Helping your employer separate employment law facts from HR fairytales will prove your worth to them as a source of expert advice, writes David Bates
If you were asked to sign a complex contract, or charged with an offence, would you rely on information obtained via Google? Would you visit a few ‘online forums’ and follow the advice given by someone with the handle ‘Helpful from Holland’? Would you follow the suggestions given by your friends at the Sunday barbecue because, according to them, ‘that’s just what everyone does’?
Hopefully not. However, it’s extraordinary just how many employers will rely on second-hand information gleaned from unreliable sources when it comes to HR and employment law. Instead of turning to experienced and qualified HR experts, they all-too-often treat HR myths as employment law fact … and it usually doesn’t end well.
Common employment law myths
For example, how many times has a colleague asked you whether they need to give an employee ‘three written warnings’ before they can lawfully dismiss them? This is an oldie but still a goodie, and it’s often then followed-up by a question relating to ‘three-month probationary periods’ which, of course, are nowhere to be found in the Fair Work Act.
Then there are the myths about wages, salaries and leave. Have you heard any of these ones recently:
- I can pay my employees whatever we agree as long it’s above the National Minimum Wage (your reply: not if they’re covered by a Modern Award or an Enterprise Agreement you can’t!)
- I pay my staff a salary, so I don’t have to worry anymore about the Modern Award (your reply: if only the Fair Work Act made things that easy!)
- Some of my employees prefer cash to taking annual leave, so I just pay it all out at the end of each year (your reply: that’s very generous of you, but also unlawful!)
“It’s extraordinary just how many employers will rely on second-hand information gleaned from unreliable sources when it comes to HR and employment law”
Of course, the above examples are just the tip of the iceberg. Many employers also assume that because ‘everyone’ operating in their particular industry are doing things in a particular way, they can too. What many don’t realise is that most of those other employers will either be covered by different Modern Awards or have workplace-specific Enterprise Agreements in place which permit those particular practices.
All of the above said, the fact is most employers are of course trying to do the right thing. Those who get it wrong are usually well-meaning employers who are simply overwhelmed by the complexity of Australia’s highly-regulated labour market. While there are certainly some employers who consider breaking the law and underpaying workers to be ‘the price of doing business’, most are grappling to comprehend detailed Modern Awards, the ten National Employment Standards (NES), and an Act which is currently more than 1000 pages long.
The home truths of employment law
However, employers ‘don’t know what they don’t know’, and this means they may not seek expert advice when they should because they genuinely believe the information they’re relying on is employment law fact when it’s actually HR fiction. That means it’s up to each of us to proactively point out HR myths to our clients, and we recommend starting with these home truths:
- Australian laws protect prospective employees from unlawful discrimination and so-called ‘adverse action’. Even a person your business never employs can, therefore, bring a claim against them (it’s a myth that only existing employees can bring claims)

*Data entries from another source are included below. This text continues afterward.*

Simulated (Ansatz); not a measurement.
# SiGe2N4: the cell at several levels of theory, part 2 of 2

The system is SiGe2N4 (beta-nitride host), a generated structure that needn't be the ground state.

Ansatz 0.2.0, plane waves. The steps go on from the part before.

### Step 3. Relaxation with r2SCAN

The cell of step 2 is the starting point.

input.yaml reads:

- Ensure advertised wages or salaries are consistent with underpinning Modern Awards, Enterprise Agreements or, if neither of these apply, with the National Minimum Wage (it’s a myth that you can pay whatever is negotiated, or just the ‘going rate’)
- Issue well-drafted employment contracts which are consistent with the statutory entitlements imposed by Australian law and industrial instruments, such as Modern Awards (it’s a myth that contracts simply override the Fair Work Act, Awards, and Enterprise Agreements)
“Those who get it wrong are usually well-meaning employers who are simply overwhelmed by the complexity of Australia’s highly-regulated labour market”
- Ensure performance management or disciplinary action is never taken ‘because’ an employee is exercising, or proposes to exercise, a protected ‘workplace right’ (it’s a myth that employers have complete discretion to take whatever action they like, whenever they like)
- Always take ‘reasonable managerial action in a reasonable way’ to reduce the risk of bullying-related claims (it’s a myth that bullying only goes on in ‘rough and tumble’ working environments)
- Carefully check whether the employee has completed the applicable ‘minimum employment period’ (it’s a myth that ‘small businesses’ are automatically excluded from the unfair dismissal laws)
- When dismissing an employee for serious misconduct, always provide an opportunity to ‘show cause’ before confirming a final decision (it’s a myth that summary dismissal means you can simply fire someone ‘on the spot’)
Helping your employer separate employment law facts from HR fairytales will prove your worth to them as a source of expert advice, and maybe even help your business live happily ever after.